Three US-listed spot HYPE exchange-traded funds have recorded $900 million in cumulative trading volume and approximately $153 million in net inflows in the 30 days since launch, according to data compiled by The Block. During the same window, spot Bitcoin ETFs registered $64 million in net outflows.
The HYPE products—tied to Hyperliquid, a decentralized perpetual futures exchange—launched in mid-January following accelerated SEC review. Daily average volume per fund has held above $30 million, a threshold that typically signals sustained market-maker interest rather than launch-day curiosity. Net inflows have been consistent across all three tickers, with no single product capturing more than 42% of cumulative flow. The outflow from Bitcoin funds was concentrated in four large vehicles, three of which are managed by firms that do not yet offer HYPE exposure.
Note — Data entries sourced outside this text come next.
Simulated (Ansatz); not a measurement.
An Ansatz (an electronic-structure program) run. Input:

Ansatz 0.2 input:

This matters because it marks the first time a non-Bitcoin, non-Ethereum crypto ETF has attracted nine-figure institutional capital within 30 days of launch. Previous altcoin filings either stalled in SEC review or launched to sub-$20 million first-month volumes. Hyperliquid's native token benefits from on-chain revenue share and governance rights within a platform that has processed over $500 billion in perpetual swap volume since 2023. Allocators are treating HYPE as infrastructure exposure rather than speculative beta, a category shift that changes the conversation in family-office investment committees.
The Bitcoin outflow is narrow but directional. Two of the four bleeding funds are offered by issuers with no competing crypto product lines, suggesting the capital is leaving the category rather than rotating internally. The other two are part of multi-product suites where HYPE is not yet available, which implies pending launches or competitive pressure. If the next SEC filing window in March produces two or more new HYPE applications from these issuers, the rotation thesis strengthens. If it does not, the outflow may reflect broader risk-off positioning in long-duration assets.
Operators and allocators should monitor three specific events. First, whether any of the four Bitcoin-outflow issuers file for HYPE products before the March 15 SEC deadline for Q1 applications. Second, whether HYPE daily volume sustains above $25 million through the end of February, past the typical 45-day post-launch decay window. Third, whether Hyperliquid's on-chain transaction fees—currently near $2 million per week—cross $3 million, which would validate the thesis that ETF demand is pulling through to the underlying protocol.
Hyperliquid processed $18 billion in perpetual swap volume in the week ending January 26, a 22% increase week-over-week.